In solo work things evolve – there used to be a time where I would use many gadgets – a sampler, a vocorder, pre-recorded tracks, objects, contact mics…, then I evolved away from it, to voice solo, then to using more video, then using video live, then only voice again, and back to layers of voice, contact mic and feedback (one of my current interests).

c. Which technology/ software do you use?

The most basic possible. I’ve worked with a variety of software over the last years: samplitude, cubase, the open source audacity. For more complex tech I’ll reach out to a collaborator. I’m very pragmatic, I’ll basically use what I need, and learn to work with that – project to project. Currently I’ve been experimenting with contact mics, and specifically with the feedback that can be created when placing them on old cookie tins – the idea for this came from me singing in my kitchen and realising that certain objects would reverberate with my voice on one or two notes. From there I wanted to work with glass domes that would split up the voice into singular notes in the space – a project that is still on hold, due to funding – but when playing around with boxes and contact mic for a project with Vincent Tholomé a Walloon poet and writer – all of the sudden one of the boxes started to sing on its own, a magical feedback moment. This must have been 4 years ago, and I still love playing with this concept.

d. Do you keep recordings of your performances? Do you intend to launch/ edit them in a standard format – like cds –, and make them public?

I used to archive meticulously, but mainly as documentation and tool for learning and advancing in my craft. Recently so much ends up online, that I’ve become less systematic. I wouldn’t use the live performances as base for publication, the live for me is too much rooted in the moment, in what is created between audience and performer. But I am currently working on a solo album, aided by sound producer and technician Brecht Beuselinck, and beside that there are a few collaborations that will see the light in various forms of publications in the future. I’ve contributed to the new album by Phil Maggi, Animalwrath, that is just nearing the end of its mastering phase. Cavalcade, a sound poetic version of the same called book by Vincent Tholomé in duo with Vincent has been finished for a year or so, and we’re currently looking for a label for it. Also a few of the Lunalia collaborations, amongst others the one with Simon Pomery and Xavier Dubois, carry the seed of possible cd’s, vinyls, download links.

 

Side 2: About the Poetic of the Act

e. How do you define your act? Is it sound poetry? Sound art? All of them or none of them? Are these definitions important to your work?
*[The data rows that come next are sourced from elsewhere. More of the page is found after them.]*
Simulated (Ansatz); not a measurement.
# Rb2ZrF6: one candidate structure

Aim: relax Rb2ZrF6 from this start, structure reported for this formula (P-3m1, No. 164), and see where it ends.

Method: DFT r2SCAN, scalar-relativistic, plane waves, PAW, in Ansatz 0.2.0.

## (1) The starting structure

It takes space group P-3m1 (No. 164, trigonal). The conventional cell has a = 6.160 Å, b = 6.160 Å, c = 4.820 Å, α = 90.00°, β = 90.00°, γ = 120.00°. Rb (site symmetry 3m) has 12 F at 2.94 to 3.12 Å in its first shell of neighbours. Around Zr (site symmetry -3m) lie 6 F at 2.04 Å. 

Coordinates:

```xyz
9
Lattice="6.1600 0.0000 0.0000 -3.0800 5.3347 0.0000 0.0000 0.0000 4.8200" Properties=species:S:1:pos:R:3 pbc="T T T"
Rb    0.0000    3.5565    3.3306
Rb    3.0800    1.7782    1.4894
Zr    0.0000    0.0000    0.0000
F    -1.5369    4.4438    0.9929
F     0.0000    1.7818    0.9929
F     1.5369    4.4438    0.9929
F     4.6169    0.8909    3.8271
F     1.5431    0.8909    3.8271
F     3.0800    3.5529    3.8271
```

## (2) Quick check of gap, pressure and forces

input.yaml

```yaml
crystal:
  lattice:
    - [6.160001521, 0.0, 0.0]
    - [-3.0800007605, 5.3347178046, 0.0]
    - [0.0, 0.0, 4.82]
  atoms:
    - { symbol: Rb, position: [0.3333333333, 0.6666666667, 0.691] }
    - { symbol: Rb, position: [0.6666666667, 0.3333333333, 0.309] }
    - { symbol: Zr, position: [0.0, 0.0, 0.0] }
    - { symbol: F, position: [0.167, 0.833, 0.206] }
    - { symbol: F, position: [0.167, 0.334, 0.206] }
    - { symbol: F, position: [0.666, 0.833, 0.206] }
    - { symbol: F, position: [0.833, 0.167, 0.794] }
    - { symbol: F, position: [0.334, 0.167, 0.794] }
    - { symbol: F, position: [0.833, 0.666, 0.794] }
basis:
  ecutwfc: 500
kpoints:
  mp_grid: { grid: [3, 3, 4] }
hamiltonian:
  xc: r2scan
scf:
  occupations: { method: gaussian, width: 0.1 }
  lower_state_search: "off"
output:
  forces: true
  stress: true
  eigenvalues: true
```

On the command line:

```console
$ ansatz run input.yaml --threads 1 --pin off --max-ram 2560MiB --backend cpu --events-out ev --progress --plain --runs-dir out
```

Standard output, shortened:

Definitions can be tricky because they exclude. When I’m asked what I do, I usually freeze, and stare blankly at the questioner, this really happens to me, then I make an attempt to define. Last time I was asked, something like this came out: “I’m a voice artist, voice is my main expression, but I spill over into performance art, into poetry, into opera and directing, into composition, into visual arts”. So I guess my ‘act’ is multiform, though a certain poetic characteristic is consistent. If you dare to define poetry as not only words, without going to the specific term ‘sound poetry’ that has historical connotations, I would define all my acts as poetic.

f. How does your voice relate to music, to chant and to word? Which (concept of) sound do you aim to achieve?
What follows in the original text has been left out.